If it’s true that the Great Recession is over or at least ending, it seems appropriate to begin to look back on the dark economic days from Spring 2008 until midyear 2010 to see what we learned during this downturn that we can apply the next time the economic cycle goes bad. Which of the strategies you deployed helped and which ones failed? One strategy that appeared logical at the time actually proved to be a drag on sales performance. A number of organizations challenged sales to increase their pipeline ratio (total pipeline revenue value to quota). The belief was that what sales needed was more opportunities to work on because the bad economy was going to reduce the total number of decisions made. Marketing teams cranked up the demand generation efforts and lowered the criteria for what qualified as a lead and pushed them to sales. Sales managers inspected factored pipelines, requesting that reps go from 3:1 to 4:1, 5:1 or even 6:1 ratio of revenue to goal under the belief that more was the answer. Salespeople responded by increasing the amount of deals they tracked and inflating the revenue value of early stage deals to satisfy their manager’s requests.
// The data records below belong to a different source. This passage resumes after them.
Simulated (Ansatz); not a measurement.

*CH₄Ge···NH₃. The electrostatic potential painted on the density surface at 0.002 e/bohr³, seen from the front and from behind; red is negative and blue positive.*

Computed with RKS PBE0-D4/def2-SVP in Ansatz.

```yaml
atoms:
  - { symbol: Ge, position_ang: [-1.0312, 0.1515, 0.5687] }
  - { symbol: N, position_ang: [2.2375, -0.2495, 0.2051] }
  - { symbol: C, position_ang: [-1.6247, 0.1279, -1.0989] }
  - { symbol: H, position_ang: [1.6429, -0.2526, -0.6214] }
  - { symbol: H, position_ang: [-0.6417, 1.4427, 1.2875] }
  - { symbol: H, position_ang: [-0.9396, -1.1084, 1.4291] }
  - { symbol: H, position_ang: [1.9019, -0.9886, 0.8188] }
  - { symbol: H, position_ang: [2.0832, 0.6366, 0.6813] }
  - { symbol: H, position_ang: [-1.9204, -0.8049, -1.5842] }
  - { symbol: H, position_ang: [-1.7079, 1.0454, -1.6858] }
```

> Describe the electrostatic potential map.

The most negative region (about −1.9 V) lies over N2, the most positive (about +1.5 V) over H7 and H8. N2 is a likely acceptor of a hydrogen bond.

What our research is proved is that the performance of sales reps who managed to a 4X or greater pipeline was lower in several key categories when compared to salespeople working with 3X or less pipeline requirement. The 3X and below group had higher pipeline conversion rates and a much higher percent of these sales reps achieved plan. What this suggests is that sales reps that focused on fewer, more winnable deals tend to do better. Flooding the rep with low quality/high quantity leads only increases their inefficiencies, forcing them to spend more time qualifying or carrying low percentage deals along to satisfy the 4X ratio requirement. It appears that the 3X group’s qualification and deal selection process gave them a better chance of success by eliminating the “loser” deals before they consume time and polluted the pipeline. The organizations that have deeper analytical insight and discipline into their pipelines made better business decisions as to which deals to pursue

We recently introduced the concept of the pursuit of perfect pipeline. The perfect pipeline promotes the concept that reps should only work on winnable deals. They are winning more by pursuing less, taking the time spent chasing unwinnable opportunities and applying that time to higher quality deals.